The number of people reporting concerns about the fees charged for breaking a fixed term mortgage with their bank is on the rise as mortgage rates fall.
Figures supplied by the Banking Ombudsman show there were a total of 27 complaints, inquiries and disputes in the first seven months of this year relating to early repayment charges - one more than the 26 reported in the whole of 2018.
Banks charge a break fee when a mortgage holder ends their term early to switch to a lower interest rate.
Fixed home loan rates have been falling in the wake of cuts to New Zealand's official cash rate and declining wholesale borrowing costs for the banks.
Reserve Bank data shows that the average two year fixed term mortgage rate advertised has fallen from 5.1 per cent in August 2017 to 4.7 per cent last month.
Last week the major banks also cut their two year fixed term mortgage rates again with Kiwibank offering a record low two year fixed term rate of 3.65 per cent beating its nearest rival ASB which is offering 3.69 per cent.
Banking Ombudsman Nicola Sladden said it typically saw complaints go up following a drop in mortgage rates by banks.
"Customers understandably want to lock in cheaper rates, but they need to understand that there are costs involved in breaking the contract early – both through break fees and cash contributions that need to be repaid."
The last time the Banking Ombudsman reported a spike in complaints was in 2015 after rates began falling.
It received 100 inquiries, complaints and disputes in that year alone.
The Banking Ombudsman only deals with a fraction of the complaints and disputes that banks get as consumers have to go through a complaints process with their bank first before the ombudsman can handle the case.
The ombudsman received seven cases in June - a highest number in a single month for a while - and found there were consistent themes coming though which related to customers being given a quote for break fees but then finding the break fees were different by the time the transaction went through, customers not appreciating that cash contributions would need to also be repaid and customers disputing the way charges have been calculated.
Sladden said its advice to consumers thinking about making changes to their lending was to get an estimate of the charges first and to carefully check the timeframe for the estimate as sometimes estimates were only based on a very short timeframe.

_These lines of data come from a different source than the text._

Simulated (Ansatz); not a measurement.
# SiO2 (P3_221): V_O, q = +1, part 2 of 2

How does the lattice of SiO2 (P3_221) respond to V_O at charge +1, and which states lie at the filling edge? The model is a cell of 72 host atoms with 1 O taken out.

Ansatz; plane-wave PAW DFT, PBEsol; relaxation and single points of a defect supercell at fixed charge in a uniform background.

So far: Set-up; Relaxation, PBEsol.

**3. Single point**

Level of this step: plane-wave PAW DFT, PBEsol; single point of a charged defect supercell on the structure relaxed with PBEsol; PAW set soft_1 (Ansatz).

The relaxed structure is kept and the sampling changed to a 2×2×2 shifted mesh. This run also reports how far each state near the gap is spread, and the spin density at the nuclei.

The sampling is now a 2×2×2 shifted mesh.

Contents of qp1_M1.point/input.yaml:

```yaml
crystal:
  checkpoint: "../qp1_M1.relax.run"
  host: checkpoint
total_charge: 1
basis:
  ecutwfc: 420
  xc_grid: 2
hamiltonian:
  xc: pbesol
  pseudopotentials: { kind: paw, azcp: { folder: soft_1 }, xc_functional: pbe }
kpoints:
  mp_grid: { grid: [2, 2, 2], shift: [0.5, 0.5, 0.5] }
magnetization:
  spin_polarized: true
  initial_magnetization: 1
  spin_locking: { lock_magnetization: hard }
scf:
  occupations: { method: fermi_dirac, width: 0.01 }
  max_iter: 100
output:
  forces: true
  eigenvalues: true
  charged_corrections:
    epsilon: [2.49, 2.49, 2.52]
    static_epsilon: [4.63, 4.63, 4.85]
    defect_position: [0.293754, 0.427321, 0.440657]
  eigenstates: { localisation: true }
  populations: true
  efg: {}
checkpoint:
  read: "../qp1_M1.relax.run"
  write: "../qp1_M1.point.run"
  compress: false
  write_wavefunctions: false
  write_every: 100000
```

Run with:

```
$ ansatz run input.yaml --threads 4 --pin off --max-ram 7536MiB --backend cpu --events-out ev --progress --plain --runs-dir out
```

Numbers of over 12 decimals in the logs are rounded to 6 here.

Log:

"Calculating early repayment charges involves a complex formula. Many – but not all – banks base the charge on the difference between the wholesale interest rate on the loan and the wholesale rate applicable when the loan is repaid early (other factors are also included in the calculation)."
Details about the charge and how it is calculated is set out in the loan documentation for the mortgage.
There is nothing stopping borrowers from trying to negotiate a lower charge, but banks are under no obligation to agree, a guide on the ombudsman website notes.
"Any reduction is entirely at banks' discretion. Borrowers should assume banks will apply the charge in full."
Sladden said when a customer asks their bank for estimates of break fees, they should also ask how long the quote is valid for, as they are generally time limited.
"Customers should also check their contracts and ask their banks about any obligations for other costs, such as repaying cash contributions."
Sladden said it was difficult to say whether they were likely to see an increase in break-fee related complaints for the rest of 2019.
"If bank rates drop further, we are likely to see the same issues coming up again."